Description Marko 2025-03-07 19:35:26 UTC
Created attachment 307779 [details]
Wireshark_cutout

Dear Linux Community,

I’m currently investigating a complex issue related to TCP connection termination and would appreciate your insights to help clarify the situation.

Background

We have a complex network setup involving multiple hops and a special implementation on the mobile provider side.

Given this setup, we rely heavily on TCP connections being gracefully closed—following the standard FIN → FIN-ACK → ACK sequence.

The Problem

For the past few months, we have been struggling with an issue where the final ACK from our client is not being sent, leaving the connection stuck in CLOSE_WAIT or LAST_ACK state on the receiver's side. This behavior is causing significant issues in our system.

What We've Tried

1.       Application-Level Investigation
o    Initially, we suspected an issue in our implementation.
o    We rebuilt several applications, but the final ACK was consistently missing.
o    We even tested with different programming languages and libraries—same issue.
2.       Kernel & TCP Stack Configuration
o    We modified various TCP stack parameters, but none of the changes resolved the problem.
Findings

To isolate the issue, we started testing with different Linux kernel versions:

·         Our current used version5.15.123 (KERNEL.PLATFORM.2.0.r10-05800-kernel.0) → Final ACK is missing, connections remain in FIN_WAIT_2.
·         5.15.104 (KERNEL.PLATFORM.2.0.r10-04600-kernel.0) → Final ACK is sent, connections close correctly.
Through systematic downgrading, we identified that 5.15.104 is the last version where the issue does not occur. We then analyzed the commits between these versions and found that the issue seems to be introduced by the following commit:

🔗 Commit 15251e783a4b
https://git.codelinaro.org/clo/la/kernel/msm-5.15/-/commit/15251e783a4b

What did we do now

We build ourselfs a small patch which reverts the commit, so that we can see if the false behavior is revered.

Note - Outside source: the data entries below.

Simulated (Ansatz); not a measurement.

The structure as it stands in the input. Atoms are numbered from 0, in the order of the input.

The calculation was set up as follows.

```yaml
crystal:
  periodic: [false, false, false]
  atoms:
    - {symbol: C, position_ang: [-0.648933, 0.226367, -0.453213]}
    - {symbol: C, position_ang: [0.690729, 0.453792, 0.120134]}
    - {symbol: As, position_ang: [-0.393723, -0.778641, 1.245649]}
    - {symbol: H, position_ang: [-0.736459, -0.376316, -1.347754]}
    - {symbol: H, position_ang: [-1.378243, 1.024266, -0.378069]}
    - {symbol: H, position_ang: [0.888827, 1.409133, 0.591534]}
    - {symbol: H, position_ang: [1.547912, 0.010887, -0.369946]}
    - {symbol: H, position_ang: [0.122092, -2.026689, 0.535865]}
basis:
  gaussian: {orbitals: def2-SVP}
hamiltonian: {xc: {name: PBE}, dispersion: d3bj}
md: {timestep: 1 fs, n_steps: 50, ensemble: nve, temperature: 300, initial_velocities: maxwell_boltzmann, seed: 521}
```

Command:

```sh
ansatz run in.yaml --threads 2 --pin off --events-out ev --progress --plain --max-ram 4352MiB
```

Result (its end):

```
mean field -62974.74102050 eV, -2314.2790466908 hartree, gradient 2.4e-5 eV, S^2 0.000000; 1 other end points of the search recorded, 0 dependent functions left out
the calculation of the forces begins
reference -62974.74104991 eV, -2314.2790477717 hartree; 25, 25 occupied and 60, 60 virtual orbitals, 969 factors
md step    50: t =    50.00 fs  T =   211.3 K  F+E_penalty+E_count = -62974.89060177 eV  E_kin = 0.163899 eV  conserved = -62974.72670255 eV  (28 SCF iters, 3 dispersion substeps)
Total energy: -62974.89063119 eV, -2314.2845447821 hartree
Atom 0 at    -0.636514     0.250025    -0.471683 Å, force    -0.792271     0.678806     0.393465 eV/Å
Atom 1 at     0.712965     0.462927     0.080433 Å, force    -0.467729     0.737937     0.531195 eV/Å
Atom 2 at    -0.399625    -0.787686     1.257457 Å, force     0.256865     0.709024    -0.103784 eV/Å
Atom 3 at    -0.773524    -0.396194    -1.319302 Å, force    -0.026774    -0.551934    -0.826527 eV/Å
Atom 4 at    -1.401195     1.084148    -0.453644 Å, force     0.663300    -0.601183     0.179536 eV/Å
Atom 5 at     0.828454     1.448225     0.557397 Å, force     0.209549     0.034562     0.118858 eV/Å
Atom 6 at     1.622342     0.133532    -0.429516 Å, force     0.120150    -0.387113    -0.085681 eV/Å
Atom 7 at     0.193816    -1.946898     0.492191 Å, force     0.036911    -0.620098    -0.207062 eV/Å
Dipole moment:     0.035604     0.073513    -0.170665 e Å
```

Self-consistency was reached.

After applying the following patch, we do no longer observe the missing ACKs:

diff --git a/net/ipv4/tcp_ipv4.c b/net/ipv4/tcp_ipv4.c
index 420d3bdeaa1b..0580d8719f37 100644
--- a/net/ipv4/tcp_ipv4.c
+++ b/net/ipv4/tcp_ipv4.c
@@ -923,7 +923,6 @@ static void tcp_v4_send_ack(const struct sock *sk,
                              &arg, arg.iov[0].iov_len,
                              transmit_time);
 
-       sock_net_set(ctl_sk, &init_net);
        __TCP_INC_STATS(net, TCP_MIB_OUTSEGS);
        local_bh_enable();
}
 
Next Steps & Questions

1.       Could this commit be responsible for suppressing the final ACK in certain network conditions?
2.       Has anyone else observed similar behavior in recent kernel versions?
3.       Are there any known workarounds or patches addressing this issue?
Any insights or suggestions on how to proceed would be greatly appreciated!

Thank you very much,

Marko